Remember this one?  (A CIA employee was terminated for leaking classified information.)  

Now, there is more from AP:
According to Washington attorney Ty Cobb,

“She [Mary McCarthy] did not leak any classified information, and she did not have access to the information apparently attributed to her by some government officials.”

Cobb furhter stated,

“Her hope is to be able to pursue her planned retirement from two decades of distinguished public service to do community service law.”

The information about secret prisons was published in the Wapo, and the writer, Dana Priest, won a Pulitzer Prize for it.

continued
This statement concurs w/that of Larry Johnson, who wrote

“The case against the CIA Intelligence Officer, Mary McCarthy, fired for her alleged role in leaking information about secret prisons to the Washington Post’s Dana Priest smells a little fishy…”

“…[McCarthy’s position was that of an] academic/policy wonk position and, again, would not put her in a position to know anything first hand about secret prisons…”

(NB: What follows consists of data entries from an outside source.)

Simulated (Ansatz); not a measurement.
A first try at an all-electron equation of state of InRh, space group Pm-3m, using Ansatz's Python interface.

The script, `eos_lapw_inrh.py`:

“…this program did not come to Mary’s attention (if the allegations are true) because she worked on it as an ops officer. Instead, it appears an investigation of the practice had been proposed or was underway. That’s another story reporters probably ought to be tracking down.”

Yesterday, Rand Beers, a professional associate,who headed intelligence programs at the National Security Council during the Clinton administration when McCarthy worked in the White House, stated,

“She was not the source for that story.”

 McCarthy authorized him to state that.

It is the opinion of Stephen Kohn, of the National Whistleblower Center, that McCarthy could have a strong case to contest her firing.  Kohn continued,

“If she was blowing the whistle on something that’s illegal, it’s our position you cannot classify the illegal conduct of government. You can’t say that’s a secret.”

OTHER CONCERNS WERE RAISED

  •  a polygraph cannot be used in criminal proceedings, and, that was the basis for the termination and the referral to the prosecutors for criminal charges.
  •  McCarthy may have been forced to make incriminating statements to other CIA investigators.
  •  any statements that were made may not be admissable in court.

When at the CIA, McCarthy served as an intelligence adviser to the White House’s National Security Council from 1996 to 2001. After President Bush took office, she left. Since leaving, she and her husband contributioned to Democratic candidates, namely, Sen. John Kerry’s Presidential campaign in 2004.

As Larry Johnson stated earlier,

she subsequently worked at the Center for Strategic and International Studies (CSIS) from 2001 thru 2005.

And, AP has also stated

McCarthy then became a visiting fellow at the Center for Strategic & International Studies, a Washington think tank, and later returned to the CIA.

At the time of her termination, Mary McCarthy was 61 years old and was w/in days of retirement.